You won't hear about it on television, but this Friday, Russian media mark a milestone date. Ten years ago, the flagship private channel NTV was taken over by state-owned Gazprom.
Its trademark three-letter logo is still on air, but the channel is completely different from what it was before the Kremlin launched its campaign to bring the leading television channels under its control — starting with NTV.
"The process that the state started 10 years ago came to its logical end," Yevgeny Kiselyov, NTV's former director, said by telephone Thursday.
NTV and other television channels were known in the 1990s for daring, if often biased, political coverage, but the media landscape changed drastically in the following decade, with most channels coming under the direct or indirect control of the state.
Critics say television has become a staple of the regime, translating the Kremlin's stance to the populace — 80 percent of whom use television as their primary source of information on politics, according to a March poll by VTsIOM, the state pollster.
State-controlled media and high oil prices "are the two legs of Putin's regime," said Vladimir Pribylovsky, head of the Panorama think tank.
"It started with NTV but soon transferred to other stations," said Kiselyov, who left Russia in 2009 to host a show on Ukrainian television. "Today, there is no federal channel that is independent of the authorities."

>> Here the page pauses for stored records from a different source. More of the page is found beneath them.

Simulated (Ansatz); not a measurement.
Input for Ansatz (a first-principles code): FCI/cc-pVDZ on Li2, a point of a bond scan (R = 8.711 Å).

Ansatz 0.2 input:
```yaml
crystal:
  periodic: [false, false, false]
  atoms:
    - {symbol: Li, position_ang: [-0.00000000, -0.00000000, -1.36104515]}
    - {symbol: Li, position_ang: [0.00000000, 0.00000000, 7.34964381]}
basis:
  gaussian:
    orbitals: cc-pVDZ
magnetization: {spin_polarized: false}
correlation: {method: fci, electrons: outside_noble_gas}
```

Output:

In the 1990s, NTV was owned by tycoon Vladimir Gusinsky. He was arrested in connection with an embezzlement case a month after Vladimir Putin was elected president in 2000, and claimed he was only released after agreeing to hand his stake in NTV over to Gazprom.
A year of heated legal battles followed, supported by NTV's crew of several hundred journalists, widely believed to be the most professional television team in the country. But on April 16, 2001, Gazprom-installed management took over the cash-strapped channel over a $210 million debt.
The majority of the crew moved to the revamped TV6 channel, owned by tycoon Boris Berezovsky, but that channel faced the same fate as NTV in 2002, while Berezovsky went into exile, moving to London. While keeping its trademark green-dot logo, NTV shifted its programming under new management, focusing on pulp crime reporting and low-brow action series instead of critical political coverage.
The situation will not change until people learn that the media can improve their everyday lives, Pribylovsky said. "Until regular people in the regions understand that their problems with bureaucracy, the ecology and the like can be addressed through the media, nothing will happen," he said.